I'm writing a data structure that converts the results of a database query. The raw structure is a java ResultSet and it would be converted to a map or class which permits accessing different fields on that data structure by either a named method call or passing a string into apply(). Clearly different values may have different types. In order to reduce burden on the clients of this data structure, my preference is that one not need to cast the values of the data structure but the value fetched still has the correct type.
For example, suppose I'm doing a query that fetches two column values, one an Int, the other a String. The result then names of the columns are "a" and "b" respectively. Some ideal syntax might be the following:
val javaResultSet = dbQuery("select a, b from table limit 1")
// with ResultSet, particular values can be accessed like this:
val a = javaResultSet.getInt("a")
val b = javaResultSet.getString("b")
// but this syntax is undesirable.
// since I want to convert this to a single data structure,
// the preferred syntax might look something like this:
val newStructure = toDataStructure[Int, String](javaResultSet)("a", "b")

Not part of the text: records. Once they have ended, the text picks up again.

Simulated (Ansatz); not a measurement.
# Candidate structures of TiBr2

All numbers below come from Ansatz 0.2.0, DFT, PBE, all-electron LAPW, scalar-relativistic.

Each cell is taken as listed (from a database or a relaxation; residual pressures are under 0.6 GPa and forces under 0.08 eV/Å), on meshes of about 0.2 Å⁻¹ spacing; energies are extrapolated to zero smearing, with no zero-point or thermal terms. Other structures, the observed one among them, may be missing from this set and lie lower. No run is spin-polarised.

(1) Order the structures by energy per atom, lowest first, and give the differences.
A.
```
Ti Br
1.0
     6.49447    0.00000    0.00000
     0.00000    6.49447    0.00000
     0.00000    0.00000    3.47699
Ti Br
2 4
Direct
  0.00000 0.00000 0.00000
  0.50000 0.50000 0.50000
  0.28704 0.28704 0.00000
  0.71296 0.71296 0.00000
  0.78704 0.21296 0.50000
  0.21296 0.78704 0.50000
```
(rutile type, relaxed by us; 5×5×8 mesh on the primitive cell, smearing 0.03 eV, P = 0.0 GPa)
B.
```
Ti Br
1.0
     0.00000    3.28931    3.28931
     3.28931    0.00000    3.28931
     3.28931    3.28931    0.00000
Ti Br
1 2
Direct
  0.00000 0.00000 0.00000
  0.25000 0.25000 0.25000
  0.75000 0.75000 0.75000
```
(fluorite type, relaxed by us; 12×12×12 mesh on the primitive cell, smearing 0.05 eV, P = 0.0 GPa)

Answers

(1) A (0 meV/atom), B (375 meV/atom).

// that is, I'm willing to state the types during the instantiation
// of such a data structure.
// then,
val a: Int = newStructure("a") // OR
val a: Int = newStructure.a
// in both cases, "val a" does not require asInstanceOf[Int].
I've been trying to determine what sort of data structure might allow this and I could not figure out a way around the casting.
The other requirement is obviously that I would like to define a single data structure used for all db queries. I realize I could easily define a case class or similar per call and that solves the typing issue, but such a solution does not scale well when many db queries are being written. I suspect some people are going to propose using some sort of ORM, but let us assume for my case that it is preferred to maintain the query in the form of a string.
Anyone have any suggestions? Thanks!
To do this without casting, one needs more information about the query and one needs that information at compiole time.
I suspect some people are going to propose using some sort of ORM, but let us assume for my case that it is preferred to maintain the query in the form of a string.
Your suspicion is right and you will not get around this. If current ORMs or DSLs like squeryl don't suit your fancy, you can create your own one. But I doubt you will be able to use query strings.
The basic problem is that you don't know how many columns there will be in any given query, and so you don't know how many type parameters the data structure should have and it's not possible to abstract over the number of type parameters.
There is however, a data structure that exists in different variants for different numbers of type parameters: the tuple. (E.g. Tuple2, Tuple3 etc.) You could define parameterized mapping functions for different numbers of parameters that returns tuples like this:
def toDataStructure2[T1, T2](rs: ResultSet)(c1: String, c2: String) =
(rs.getObject(c1).asInstanceOf[T1],
rs.getObject(c2).asInstanceOf[T2])
def toDataStructure3[T1, T2, T3](rs: ResultSet)(c1: String, c2: String, c3: String) =
(rs.getObject(c1).asInstanceOf[T1],
rs.getObject(c2).asInstanceOf[T2],
rs.getObject(c3).asInstanceOf[T3])
You would have to define these for as many columns you expect to have in your tables (max 22).
This depends of course on that using getObject and casting it to a given type is safe.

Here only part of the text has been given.